Migrations

ORM::ActiveRecord includes commands to migrate your database. Migrations include adding and removing tables as well as adding and removing columns and indexes.

Migration files contain either a single change method (see Reversible migrations) or a pair of up and down methods. The up method is the forward change you want to perform. The down method should contain what you want to happen if you decide to rollback the changes from the up method.

Examples

db/migrate/001-create-users.raku

use ORM::ActiveRecord::Schema::Migration;

class CreateUsers is Migration {
  method up {
    self.create-table: 'users', [
      fname => { :string, limit => 32 },
      lname => { :string, limit => 32 }
    ]
  }

  method down {
    self.drop-table: 'users';
  }
}

db/migrate/002-create-pages.raku

use ORM::ActiveRecord::Schema::Migration;

class CreatePages is Migration {
  method up {
    self.create-table: 'pages', [
      user => { :reference },
      name => { :string, limit => 32 }
    ]
  }

  method down {
    self.drop-table: 'pages';
  }
}

Column types

create-table and add-column accept the same column-type vocabulary. The canonical name (the adjective on the right-hand side) is what you pass; the DDL produced is adapter-aware (see Adapters for the per-engine differences).

Type	Notes
:string	Variable-length text. Accepts limit => N (defaults to 255).
:text	Unbounded text. No limit.
:integer	Whole-number column.
:boolean	True/False. Storage varies by adapter (BOOLEAN, TINYINT(1), INTEGER 0/1).
:datetime	Timestamp without explicit timezone semantics.
:timestamp	Synonym for :datetime.
:reference	Foreign-key column. The column declared as user => { :reference } becomes user_id INTEGER plus an index. See the pages / subscriptions examples above.

Every column type accepts a default => $value option to set a column-level default.
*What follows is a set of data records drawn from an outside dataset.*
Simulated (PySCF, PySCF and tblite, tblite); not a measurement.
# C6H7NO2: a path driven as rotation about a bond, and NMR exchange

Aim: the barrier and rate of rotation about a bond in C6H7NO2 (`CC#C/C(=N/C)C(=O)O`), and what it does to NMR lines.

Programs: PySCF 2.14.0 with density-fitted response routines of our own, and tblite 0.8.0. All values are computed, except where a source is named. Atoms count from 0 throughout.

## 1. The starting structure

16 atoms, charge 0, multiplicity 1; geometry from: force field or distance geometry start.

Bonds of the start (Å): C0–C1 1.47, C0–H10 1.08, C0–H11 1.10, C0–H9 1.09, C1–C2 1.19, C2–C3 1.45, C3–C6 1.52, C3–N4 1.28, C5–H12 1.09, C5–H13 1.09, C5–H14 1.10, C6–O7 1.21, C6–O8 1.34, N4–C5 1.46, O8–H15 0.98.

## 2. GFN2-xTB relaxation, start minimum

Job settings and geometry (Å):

self.create-table: 'articles', [
  title       => { :string, limit => 64 },
  body        => { :text },
  view_count  => { :integer, default => 0 },
  published   => { :boolean, default => False },
  published_at => { :datetime },
];

Adding and removing columns

add-column adds a single column to an existing table. The column spec uses the same shape as inside create-table:

self.add-column: 'games', :year => { :integer };
self.add-column: 'games', :title => { :string, limit => 80 };

remove-column is the inverse and takes the bare column name:

self.remove-column: 'games', :year;

A typical pair lives in up / down:

class AddGamesYear is Migration {
  method up {
    self.add-column: 'games', :year => { :integer };
  }

  method down {
    self.remove-column: 'games', :year;
  }
}

Changing columns

After a table exists, four methods alter the shape of a column in place:

Method	Effect
change-column	Replace the column's type (and optionally its default / null / comment)
change-column-default	Set or drop the column's default value
change-column-null	Toggle the NOT NULL constraint
change-column-comment	Set or clear the column comment

self.change-column:         'users', 'name', 'text';
self.change-column:         'users', 'name', 'string', limit => 80, null => False;

self.change-column-default: 'orders', 'status', 'pending';
self.change-column-default: 'orders', 'status', Nil;          # drop the default

self.change-column-null:    'users', 'email', False;          # SET NOT NULL
self.change-column-null:    'users', 'email', True;           # DROP NOT NULL
self.change-column-null:    'users', 'label', False, 'unknown';  # backfill, then NOT NULL

self.change-column-comment: 'users', 'email', 'primary contact address';

Reversibility

Inside change, only operations whose inverse is unambiguous run on down:

Operation	Reversible in change?
change-column-null(t, c, $bool)	Yes — the bool is toggled on down
change-column-default(t, c, :from, :to)	Yes — from/to are swapped on down
change-column-comment(t, c, :from, :to)	Yes — from/to are swapped on down
change-table-comment(t, :from, :to)	Yes — from/to are swapped on down
change-column	No — raises X::IrreversibleMigration on down
change-column-default(t, c, $value)	No — raises unless the from:/to: form is used
change-column-comment(t, c, $value)	No — raises unless the from:/to: form is used
change-table-comment(t, $value)	No — raises unless the from:/to: form is used

For the irreversible cases, provide explicit up / down pairs or wrap the call in reversible. The from: / to: shorthand keeps a default / comment change inside change:

class RenameOrderStatus is Migration {
  method change {
    self.change-column-default: 'orders', 'status',
      from => 'pending', to => 'awaiting_review';
  }
}

Table comments

change-table-comment sets a comment on the whole table:

self.change-table-comment: 'orders', 'one row per checkout';
self.change-table-comment: 'orders', :from('old text'), :to('new text');

Adapter differences

Operation	PostgreSQL	MySQL	SQLite
change-column	ALTER ... TYPE	MODIFY COLUMN (re-emits the column definition with introspected null / default / comment merged)	Not supported — raises
change-column-default	ALTER ... SET/DROP DEFAULT	ALTER ... SET/DROP DEFAULT	Not supported — raises
change-column-null	ALTER ... SET/DROP NOT NULL	MODIFY COLUMN with introspected type	Not supported — raises
change-column-comment	COMMENT ON COLUMN ...	MODIFY COLUMN ... COMMENT '...'	Silent no-op (SQLite has no column comments)
change-table-comment	COMMENT ON TABLE ...	ALTER TABLE ... COMMENT = '...'	Silent no-op (SQLite has no table comments)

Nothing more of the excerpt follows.